06-30-2022, 07:13 PM
(06-30-2022, 06:30 PM)beechnut79 Wrote: Just a few days ago I saw a post concerning gas prices, and despite record highs it was predicted that it will be like all the other times, where folks gripe for a while, then get used to it and willing pay the inflated price.
Prices will adjust to accommodate higher fuel prices, and people will change their ways. Pleasure travel might completely drop off. People may do more shopping on the Web. Given a choice between ordering cat food on line and traveling seventy miles to buy it, I used the Big A twice in the last six months. Books, video, and compact disks? Sure, I can get those on line if they aren't in a local thrift shop. I never expected to buy cat food from the Big A!
People are more likely to rely upon local entertainments, which means that we may have more people watching high-school sports and band concerts. Live music might get a boost as more people of limited talent become the attraction for bars and restaurants.
People may decide that gas prices are so high that a household improvement such as painting or remodeling makes more sense than does taking the usual cross-country trip. As I have found, one can take the dial-a-ride service to travel within town, My car gets about 10 mpg in stop-and-go traffic and perhaps 30 in freeway traffic. You would be surprised at how small-town driving eats gasoline. If I really did live in town I would use a bicycle for much of my travel in town (eschewing a bicycle only in bad weather). I need to use roads to get to town on which the speed limit is 55 mph (snicker, snicker if you believe that people observe that speed).
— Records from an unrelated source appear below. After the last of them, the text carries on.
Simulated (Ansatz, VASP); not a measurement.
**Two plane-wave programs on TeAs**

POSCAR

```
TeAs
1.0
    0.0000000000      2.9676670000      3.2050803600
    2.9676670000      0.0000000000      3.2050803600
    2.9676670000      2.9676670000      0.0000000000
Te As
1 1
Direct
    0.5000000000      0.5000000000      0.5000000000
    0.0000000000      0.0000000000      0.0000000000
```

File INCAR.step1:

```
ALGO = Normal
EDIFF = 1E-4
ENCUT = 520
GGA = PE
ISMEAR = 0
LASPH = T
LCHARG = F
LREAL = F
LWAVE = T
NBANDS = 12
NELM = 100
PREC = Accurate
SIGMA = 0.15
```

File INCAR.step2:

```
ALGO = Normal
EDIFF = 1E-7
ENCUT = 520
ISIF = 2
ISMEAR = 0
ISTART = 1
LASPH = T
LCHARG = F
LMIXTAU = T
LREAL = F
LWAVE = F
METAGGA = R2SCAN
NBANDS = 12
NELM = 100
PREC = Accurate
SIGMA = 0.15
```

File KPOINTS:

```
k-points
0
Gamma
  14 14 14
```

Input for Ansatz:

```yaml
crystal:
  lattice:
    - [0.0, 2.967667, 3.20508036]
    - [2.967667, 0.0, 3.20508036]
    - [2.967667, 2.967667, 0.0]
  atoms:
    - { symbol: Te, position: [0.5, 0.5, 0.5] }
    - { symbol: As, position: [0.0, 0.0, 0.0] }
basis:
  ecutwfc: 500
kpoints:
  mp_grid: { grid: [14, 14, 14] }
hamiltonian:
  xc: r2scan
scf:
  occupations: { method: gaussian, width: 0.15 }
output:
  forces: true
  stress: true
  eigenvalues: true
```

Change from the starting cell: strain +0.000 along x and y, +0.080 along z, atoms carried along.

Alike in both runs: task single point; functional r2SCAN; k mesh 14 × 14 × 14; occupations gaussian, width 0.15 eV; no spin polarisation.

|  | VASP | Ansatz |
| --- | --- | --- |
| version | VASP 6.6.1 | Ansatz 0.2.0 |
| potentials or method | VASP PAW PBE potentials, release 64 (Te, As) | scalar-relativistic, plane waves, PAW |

(An aside: I reported a second-tier highway to the State Police for having plenty of opportunity for picking up speeders who travel at freeway speeds because the road is low, straight, and flat when I was walking a dog nearby. Within a couple weeks I saw Michigan state police pulling people over on that road, one that they rarely patrolled.
Electric cars will steadily supplant gas-buggies (they are much more efficient for stop-and-go driving because the motor can absorb engine power from braking, and those vehicles use much less power while idling. Having driven one, I have noticed that above 40 mpg, power consumption is a linear function of speed, which explains why my car uses little more power at 70 mph than at 30 mph. Hybrid vehicles may be the norm, but how common is your cross-country road-trip? Maybe with self-driven vehicles we could have roads on which travel is around 40 mph because one can sleep at the wheel while the car recharges much like an electrified train or trolley on such a road.
Economic realities will more shape spending habits than will technology. If you are making $3200 a month and spending $2400 a month on rent, then you really are poor. I have said that there is no techno-fix for food shortages, but neither is there one for gouging, either.
The ideal subject of totalitarian rule is not the convinced Nazi or the dedicated Communist but instead the people for whom the distinction between fact and fiction, true and false, no longer exists -- Hannah Arendt.